5. Environmental Education is compulsory at the ICSE & ISC examinations whereas this is not so at the CBSE examination. CISCE, in a panic reaction to Supreme Court ruling regarding EE, rushed into it while CBSE is content to wait a review of this ruling where the matter may be dropped/modified.

6. From next year CBSE will give only grades in the examination results. This is seen as a progressive move. ICSE has not made such an announcement as yet; it is struggling to keep its head over the waters of internal (mis)management issues which may take quite some time to sort out.

7. It is a myth that ICSE is well recognized all over the world and not CBSE. Now UCAS recognizes CBSE at par with ISC .

8. CBSE has in recent years been very proactive in devising new courses that are academic with a vocational slant. It is more responsive to the needs of a dynamically changing pedagogical scenario. The NCERT connection makes it a very pro-active education board and not just an examining body.

9. The concept of “Front Line Curriculum” has been put in place in CBSE that requires syllabi be done on an on-going basis and 10 per cent of irrelevant or outdated material is replaced with more pertinent matter. CISCE has no academically designed process or programme for syllabi revision/upgradation.

10. CBSE has well-networked state-and national-level sports (both indoor and outdoor) activities. CISCE has a state and national level essay writing competition and debate.

11. Examination schedule in CBSE is more student friendly than that in CISCE.

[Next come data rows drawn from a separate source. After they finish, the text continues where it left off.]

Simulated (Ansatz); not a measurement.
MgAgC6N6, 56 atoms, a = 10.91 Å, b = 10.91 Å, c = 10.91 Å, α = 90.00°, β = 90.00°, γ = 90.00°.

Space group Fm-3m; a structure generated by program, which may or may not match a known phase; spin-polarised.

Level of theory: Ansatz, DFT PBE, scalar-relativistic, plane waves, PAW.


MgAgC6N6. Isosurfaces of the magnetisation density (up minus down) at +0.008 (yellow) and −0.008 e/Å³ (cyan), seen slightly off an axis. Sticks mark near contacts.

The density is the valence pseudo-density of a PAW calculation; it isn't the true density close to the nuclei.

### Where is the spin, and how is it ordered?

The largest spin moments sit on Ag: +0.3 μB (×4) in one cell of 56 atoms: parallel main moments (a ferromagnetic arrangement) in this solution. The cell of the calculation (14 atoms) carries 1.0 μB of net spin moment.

12. The current leadership in CISCE does not inspire confidence, unlike CBSE and NCERT that has renowned educationists managing the affairs. CISCE’s unspoken but obvious policy of keeping out non-angloindians from key positions makes it an insular body with poor prospects for the future. For example, its decision making body, the Executive Committee, does not have a single non-angloindian on it; the Chairman and the Secretary are both anglo-indians with little or no credentials as educationists.